Charles Leclerc was looking for a way round Vettel on the first corner but his team mate squeezed him out and Leclerc found his car running over the curb and onto dust and grass. An eventful first corner!

Photograph courtesy of Ferrari ©

Bottas had already opened up a 1.267 lead by lap three as he surged ahead of the field. Ricciardo, now with a new front wing attached after his pit stop, was told on the radio by his team that there was damage to right hand side of his Renault which was causing load loss. As lap four sped by it was Bottas who posted the fastest lap with a 1:29.246. The top ten were now covered by less than eleven seconds. Lando Norris was running in tenth and Zak Brown confirmed that McLaren were looking at managing the tyres, eyeing a potential points finish for the debutant.

 Charles Leclerc had another “off-road” moment on lap ten when his Ferrari went skating across the grass which meant he lost touch with Vettel.

McLaren would have problems on lap eleven as smoke began to puff from the rear of Carlos Sainz’s car. As he reached turn sixteen there was even more smoke and flames could be seen licking up from the rear. Sainz was told to stop the car, which he did just before the entrance of the pit lane as the smoke billowed from the car. The first retirement from the race and a disappointing weekend for the Spaniard.

Mercedes were on the radio to Bottas telling him that they may extend his first stint as he opened his lead over Hamilton to 3.6 seconds. Hamilton responded on lap fourteen to post the fastest lap of the race with a 1:28.616.

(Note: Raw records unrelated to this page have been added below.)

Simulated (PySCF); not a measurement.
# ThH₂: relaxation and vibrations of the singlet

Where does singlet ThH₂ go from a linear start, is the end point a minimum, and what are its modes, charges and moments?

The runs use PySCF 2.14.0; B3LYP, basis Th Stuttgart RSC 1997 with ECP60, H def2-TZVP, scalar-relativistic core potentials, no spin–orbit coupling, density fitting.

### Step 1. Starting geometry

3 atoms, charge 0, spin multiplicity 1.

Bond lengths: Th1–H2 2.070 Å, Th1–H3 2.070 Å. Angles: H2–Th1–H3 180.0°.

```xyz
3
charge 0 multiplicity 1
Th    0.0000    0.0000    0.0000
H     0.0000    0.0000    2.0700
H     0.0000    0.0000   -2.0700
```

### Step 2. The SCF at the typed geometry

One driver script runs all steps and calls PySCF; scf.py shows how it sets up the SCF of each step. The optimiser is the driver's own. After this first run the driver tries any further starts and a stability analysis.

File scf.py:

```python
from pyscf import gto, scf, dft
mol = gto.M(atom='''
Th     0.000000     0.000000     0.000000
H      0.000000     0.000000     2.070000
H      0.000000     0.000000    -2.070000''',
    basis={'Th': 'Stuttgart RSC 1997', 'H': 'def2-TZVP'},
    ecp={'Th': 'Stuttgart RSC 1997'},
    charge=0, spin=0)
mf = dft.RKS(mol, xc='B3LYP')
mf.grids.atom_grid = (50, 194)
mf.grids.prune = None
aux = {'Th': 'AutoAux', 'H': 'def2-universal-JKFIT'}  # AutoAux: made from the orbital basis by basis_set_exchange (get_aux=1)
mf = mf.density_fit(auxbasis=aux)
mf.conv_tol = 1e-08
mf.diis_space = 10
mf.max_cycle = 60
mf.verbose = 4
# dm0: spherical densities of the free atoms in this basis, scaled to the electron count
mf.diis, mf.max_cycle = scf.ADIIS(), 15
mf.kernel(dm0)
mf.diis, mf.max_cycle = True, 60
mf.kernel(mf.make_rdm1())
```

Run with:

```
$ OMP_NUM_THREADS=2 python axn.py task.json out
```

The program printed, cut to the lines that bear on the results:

Photograph courtesy of Mercedes-AMG Petronas – © LAT Images

Kimi Raikkonen had pitted his Alfa Romeo on lap thirteen and this appeared to have a chain reaction of other stops. Hulkenberg was next in followed by Vettel, which appeared to indicate that Ferrari were trying to under-cut Mercedes. Next into the pit were Magnussen and Albon. As Albon exited the pits Hulkenberg tried to take him round the outside but ran wide.  Lewis Hamilton was next in to the pits on lap sixteen as Bottas posted a fastest lap time of 1:28.217. Romain Grosjean also pitted but a problem with securing the front left tyre meant it was a slow stop. He eventually left the pits to come under immediate pressure from Albon in the Toro Rosso, but held on to keep his place. Vettel responded to the Mercedes pace by marking up a fastest lap of 1:27.954.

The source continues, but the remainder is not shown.